It is nearly impossible for me to distinguish the reviewer from the fan; I will fail miserably in my job as the reviewer but succeed in saying, as a fan of The Bongos “THIS ALBUM WAS WORTH THE WAIT”. It’s simple. As much as I love The Bongos, I didn’t think 1985’s Beat Hotel was a great release. It had a few good songs but suffered from the same syndrome as many albums of that period – too much layering; too much stuff – too much ’80’s. Phantom Train, which was recorded during 1985 and 1986 (mostly) at Compass Point (in the Bahamas), has exactly the right balance: fantastic songs; strong arrangements – stripped down to basic 2 guitars/bass/drums with acoustic guitar for rhythm coloring and some keyboards for embellishment; Richard Barone’s vocals are amongst the finest I’ve ever heard him do – passionate, convincing, emotional, confident. The harmonies weaved into the songs are rich and engulfing. The tighter-than-tight, totally in synch rhythm section of thunder-drummer Frank Giannini and bass-maestro Rob Norris sound better than ever – you can hear them, hear the power. Phantom Train reads – all the songs fit together seamlessly. So it leads me to ask aloud the question (of which I do know the answer to, but I’ll ask anyway): why the fuck didn’t this come out until now? Did The Bongos not realize that this album is, indeed, their finest hour? No matter – it’s here; I couldn’t be happier.

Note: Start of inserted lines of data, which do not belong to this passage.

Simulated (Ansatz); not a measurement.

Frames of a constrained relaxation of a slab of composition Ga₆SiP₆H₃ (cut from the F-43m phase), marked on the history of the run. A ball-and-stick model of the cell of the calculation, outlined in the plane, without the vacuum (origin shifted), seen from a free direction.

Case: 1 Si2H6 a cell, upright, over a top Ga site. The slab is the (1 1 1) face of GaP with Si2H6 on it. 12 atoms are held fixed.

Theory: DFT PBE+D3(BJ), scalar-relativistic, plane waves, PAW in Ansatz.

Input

So on to some of the personal perspective: I’d often wondered what songs Richard Barone used from Phantom Train for his “Cool Blue Halo” performances. I once asked him and he said “Tangled In Your Web”, which I tried to hear in my mind as a Bongos song. Well, it’s on this album. BUT… so is a very personal favorite, “I Belong To Me” and “River To River”, which was the first single from Barone’s Primal Dream and has a killer bass line on the band’s version. All of these band versions have a full sound; powerful (a recurring theme) and emotional and give the songs a perspective I hadn’t seen before, since I only knew the stripped-down solo versions. As it stands, “I Belong To Me” is gorgeous and gripping; “Tangled In Your Web” IS as close as to the version I’d imagined – maybe a little more colored in, but still hits the target. And it doesn’t matter what version you prefer, these songs are still meisterwerks.
As for the unheard tracks, “My Wildest Dreams” (which had been aired previously by Richard for his “Cool Blue Halo 25th Anniversary” show and released as the leadoff track for the album in August) is an instant Bongos classic – hooky, driven, catchy – what you want and expect from The Bongos. But it’s like that throughout the album. A joyously rocked-out version of “Sunshine Superman”, the Donovan classic, is here; “Diamond Guitar” is, again, pure Bongos – crisp, lush acoustic guitar interplay, strident rhythm and soaring melodies abound. “Roman Circus” (another song that appeared on Barone’s Primal Dream) is a powerhouse and determined-sounding, given the full Bongos treatment. A personal favorite, James Mastro’s “Town Of One”, which I remember hearing at a Bongos show in early ’86, is beefy and rocking. For my money, however, the standout track (from those not previously heard and loved) is “Saturn Eyes” – a Beach Boys-like epic with time signature shifts and an urgent guitar strum leading to the kick-ass chorus; it’s here that Barone’s voice reaches a height that I can’t properly describe.
It’s one thing to wax poetic about “lost” albums – Smile, etc. – and often is the case where you’re inevitably let down once you hear it/it’s been released. That is far from the reaction I’ve had in listening to Phantom Train. It’s everything I could have hoped for and more. And you should want it now as much I did. It’s also fitting that this album is released by the New Jersey-based, newly resuscitated Jem label, who first graced the United States with The Bongos’ debut Drums Along The Hudson. It all comes full circle now. The Bongos can be proud that this album is theirs – it is their finest work without hesitation or question.